Baptisms are a wonderful time for a parish, and Miss Lilly Hines has traveled a long way to be with us today, to become our newest member of the Body of Christ. Today she will be marked as Christ’s own forever.
Open your prayer books to page 308 and please notice that important sentence where we say: “Now you are sealed by the Holy Spirit in Baptism and marked as Christ own forever.”
The last time we did a baptism, after the service, I felt a tug on my robe from one of the children who said, “I looked and looked, and I couldn’t find the mark.”
Surprised and not thinking very clearly, I said, “what mark?” To which she replied, “the mark you said was on the baby’s head after you washed it.” “Oh,” I said, “you mean Christ’s mark? Well, it’s there, and it won’t come off, even when you wash it. But you can’t see it.”
“How do you know?” she asked, skeptically.
“Because it grows up with us, and never leaves us. It is sort of like when a person gets lost and needs to send out a flare so we know where she is. God can always find us because of the mark.”

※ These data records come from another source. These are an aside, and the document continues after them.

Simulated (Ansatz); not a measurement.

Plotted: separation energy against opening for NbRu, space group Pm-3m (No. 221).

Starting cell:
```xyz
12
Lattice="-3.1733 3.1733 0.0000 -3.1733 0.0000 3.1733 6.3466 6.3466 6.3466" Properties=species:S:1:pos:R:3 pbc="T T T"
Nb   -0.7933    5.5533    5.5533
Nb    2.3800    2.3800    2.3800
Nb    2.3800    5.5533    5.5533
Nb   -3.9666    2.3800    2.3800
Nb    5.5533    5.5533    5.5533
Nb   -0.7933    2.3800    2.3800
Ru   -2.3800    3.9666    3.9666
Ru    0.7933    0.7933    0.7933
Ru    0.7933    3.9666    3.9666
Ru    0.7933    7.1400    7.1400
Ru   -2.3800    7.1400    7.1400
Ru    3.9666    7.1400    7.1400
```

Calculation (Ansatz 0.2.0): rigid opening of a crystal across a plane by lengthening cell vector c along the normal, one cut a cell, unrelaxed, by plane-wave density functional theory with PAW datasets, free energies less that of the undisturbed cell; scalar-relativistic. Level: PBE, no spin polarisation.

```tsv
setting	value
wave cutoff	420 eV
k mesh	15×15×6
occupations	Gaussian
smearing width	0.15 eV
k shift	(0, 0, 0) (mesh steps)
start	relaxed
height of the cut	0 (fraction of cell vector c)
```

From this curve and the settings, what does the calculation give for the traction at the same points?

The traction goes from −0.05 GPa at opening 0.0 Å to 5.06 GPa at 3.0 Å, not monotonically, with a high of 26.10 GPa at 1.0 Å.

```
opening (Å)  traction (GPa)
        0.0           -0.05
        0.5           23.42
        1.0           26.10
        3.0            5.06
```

“Are you sure?” she asked.
“Yes, I am sure. The way you can tell if the mark is there is by the way people live their lives and treat each other. I’m sure it’s there, but it took me a long time to be
Finally she said, “I know. It must be like when of those stamps those only shows up under the purple light. Do you think Jesus has one of those?”
“I’m sure he does,” I replied.
The mark that will rest upon little Lilly’s head will be eternal and invisible, but we pray it will make quite a difference in her life. Because she cannot see it on her forehead, we must tell her that it is there. Just as we have faith that Jesus will know her, so we promise to accept her, and to love her with a love that is holy and life giving. That is an incredible promise!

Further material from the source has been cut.